Components of Adjustable Rate Mortgages
To understand an ARM, you must have a working knowledge of its components.
Those components are:
Index: A financial indicator that rises and falls, based primarily
on economic fluctuations. It is usually an indicator and is therefore the basis
of all future interest adjustments on the loan. Mortgage lenders currently use
a variety of indexes.
Margin: A lender's loan cost plus profit. The margin is added
to the index to determine the interest rate because the index is the cost of
funds and the margin in the lender's cost of doing business plus profit.
Initial Interest: The rate during the initial period of the
loan, which is sometimes lower than the note rate. This initial interest may
be a teaser rate, an unusually low rate to entice buyers and allow them to more
readily qualify for the loan.
Note Rate: The actual interest rate charged for a particular
loan program.
Adjustment Period: The interval at which the interest is scheduled
to change during the life of the loan (e.g. annually).

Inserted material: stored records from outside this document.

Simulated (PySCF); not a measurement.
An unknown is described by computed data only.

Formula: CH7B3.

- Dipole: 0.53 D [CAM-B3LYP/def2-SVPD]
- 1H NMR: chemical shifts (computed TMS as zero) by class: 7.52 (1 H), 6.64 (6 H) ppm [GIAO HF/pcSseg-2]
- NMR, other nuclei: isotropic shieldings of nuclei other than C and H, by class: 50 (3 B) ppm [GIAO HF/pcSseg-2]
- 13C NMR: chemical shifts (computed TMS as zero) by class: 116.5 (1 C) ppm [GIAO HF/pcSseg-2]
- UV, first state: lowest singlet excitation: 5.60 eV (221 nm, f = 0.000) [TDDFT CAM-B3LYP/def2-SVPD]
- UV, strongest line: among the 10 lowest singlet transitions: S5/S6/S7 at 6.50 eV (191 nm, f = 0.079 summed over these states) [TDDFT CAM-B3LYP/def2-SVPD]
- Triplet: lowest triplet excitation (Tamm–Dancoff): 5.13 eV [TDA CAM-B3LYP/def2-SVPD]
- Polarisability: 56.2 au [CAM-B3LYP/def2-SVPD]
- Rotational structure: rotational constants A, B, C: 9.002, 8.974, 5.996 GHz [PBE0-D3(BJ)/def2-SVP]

Interest Rate Caps: Limit placed on the up-and-down movement
of the interest rate, specified per period adjustment and lifetime adjustment
(e.g. a cap of 2 and 6 means 2% interest increase maximum per adjustment with
a 6% interest increase maximum over the life of the loan).
Negative Amortization: Occurs when a payment is insufficient
to cover the interest on a loan. The shortfall amount is added back onto the
principal balance.
Convertibility: The option to change from an ARM to a fixed-rate
loan. A conversion fee may be charged.
Carryover: Interest rate increases in excess of the amount
allowed by the caps that can be applied at later interest rate adjustments (a
component that most newer ARMs are deleting).